Kbase 18293: Should your database blocksize always be 8K?
Autor |
  Progress Software Corporation - Progress |
Acesso |
  Público |
Publicação |
  11/2/2007 |
|
Status: Verified
GOAL:
Should your database blocksize always be 8K?
GOAL:
What to consider when deciding on database block sizes?
GOAL:
What is the best database blocksize to use?
FACT(s) (Environment):
Progress 8.x
Progress 9.x
OpenEdge 10.x
All Supported Operating Systems
OpenEdge Database Category: Performance
FIX:
Beginning with Progress 8.2A, the ability to specify the database blocksize was introduced (1KB, 2KB, 4KB, 8KB). On most UNIX platforms an 8K blocksize is the default filesystem blocksize when creating a filesystem with the NEWFS command and not specifying the -b to be otherwise.

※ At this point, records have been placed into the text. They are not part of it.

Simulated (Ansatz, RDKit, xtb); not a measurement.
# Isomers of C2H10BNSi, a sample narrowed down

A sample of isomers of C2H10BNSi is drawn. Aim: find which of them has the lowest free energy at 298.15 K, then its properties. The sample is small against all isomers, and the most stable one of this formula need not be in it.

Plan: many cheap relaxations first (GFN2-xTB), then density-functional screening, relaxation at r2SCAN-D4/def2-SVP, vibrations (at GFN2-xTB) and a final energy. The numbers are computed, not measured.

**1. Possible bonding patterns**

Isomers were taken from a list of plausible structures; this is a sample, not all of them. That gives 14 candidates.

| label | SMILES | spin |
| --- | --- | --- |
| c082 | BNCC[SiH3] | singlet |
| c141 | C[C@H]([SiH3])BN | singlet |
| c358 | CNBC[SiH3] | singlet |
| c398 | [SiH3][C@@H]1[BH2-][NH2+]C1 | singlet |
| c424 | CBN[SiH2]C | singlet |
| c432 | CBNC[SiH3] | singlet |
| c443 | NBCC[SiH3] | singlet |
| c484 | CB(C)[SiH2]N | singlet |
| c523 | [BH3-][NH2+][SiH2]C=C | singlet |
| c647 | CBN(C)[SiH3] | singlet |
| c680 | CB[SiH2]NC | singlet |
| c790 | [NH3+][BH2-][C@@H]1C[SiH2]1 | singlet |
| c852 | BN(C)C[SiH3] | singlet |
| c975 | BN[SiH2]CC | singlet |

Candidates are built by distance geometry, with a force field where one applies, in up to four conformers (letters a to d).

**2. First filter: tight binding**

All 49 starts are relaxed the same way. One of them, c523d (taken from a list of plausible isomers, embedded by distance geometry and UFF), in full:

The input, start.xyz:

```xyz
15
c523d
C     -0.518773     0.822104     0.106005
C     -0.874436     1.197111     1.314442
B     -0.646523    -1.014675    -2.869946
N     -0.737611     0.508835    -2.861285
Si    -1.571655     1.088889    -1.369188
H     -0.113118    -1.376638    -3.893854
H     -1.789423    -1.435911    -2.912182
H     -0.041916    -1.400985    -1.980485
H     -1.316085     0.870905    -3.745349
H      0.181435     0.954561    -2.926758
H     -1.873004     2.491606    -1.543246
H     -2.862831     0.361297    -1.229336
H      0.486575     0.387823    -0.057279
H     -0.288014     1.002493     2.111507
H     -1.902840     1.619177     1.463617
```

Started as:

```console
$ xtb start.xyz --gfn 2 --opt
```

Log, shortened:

Before the introduction of this Progress feature, the database blocksize was limited to one Progress database blocksize specific to the supported platform. This blocksize frequently did not match the actual filesystem blocksize because these values were chosen many years ago before modern file systems evolved.
The advantage of matching the database blocksize with the filesystem blocksize, is that database I/O is better optimized. The best performance is obtained when the database blocksize is the same as, or a multiple of the filesystem blocksize. Having a mismatch of blocksize may cause unnecessary OS reads when a database block needs to be written to disk.
One should always use a database block size that matches the filesystem's page size or block size (depending on the type of filesystem). Using a smaller database block size gives bad performance. Using a larger database block size decreases reliability slightly. It introduces a small possibility that a database block could be partially written to disk if a complete system crash (say a power failure) occurs at the right moment. In most cases, database writes will
be atomic, but not always. Database writes will usually be performed as a single disk write by the OS even though two filesystem pages may be involved. But sometimes a database block could be split across a track boundary and the write not be atomic.
8k blocksize will /generally/ give better performance than 4k. There are exceptions, such as if the records per block is less than 32 and the average record size is very small and there are many of them.
The reliability problem is real. The probability of it happening is very low, but if it does, then whatever data block was partially written cannot be corrected by crash recovery. Crash recovery will fail and and the database becomes unusable.
When the database blocksize (say 1 KB) is smaller than the filesystem blocksize (say 8KB), the following happens:
On reads:
1.) Progres requests a 1 kb block from the OS through a read() system call.
2.) The OS finds the correct filesystem block and reads 8K into a kernel buffer then it copies 1K into the database buffer pool.
On writes, the things can really get bogged down:
1.) Progress requests a write of 1K through the write() system call
2.) The OS then has to read the appropriate 8K block from disk because it is no longer in the kernel buffers
3.) Copy in 1K from the write call
4.) Write the 8K kernel buffer
So I/O operations on writes can be doubled and in addition, you may have to wait for the disk to spin all the way around.
If the OS blocksize is 1K (check that it is), then if you have an 8K database blocksize, the OS will need to perform 8 physical I/O's for every database block read. However you will see a benefit regarding index blocks. With larger index blocks more keys can be stored in a single block, so less block reads need
to be performed to find specific keys. This can have a dramatic performance benefit on your system.
If you can change the filesystem blocksize to 8K, you will see a benefit all around (assuming you change the database blocksize to 8K as well).
To change your database blocksize to 8K do the following:
1) Dump and Load your database.
2) Create the database with PROSTRCT utility using -blocksize 8192.
3) procopy $DLC/empty8 into the newly created database.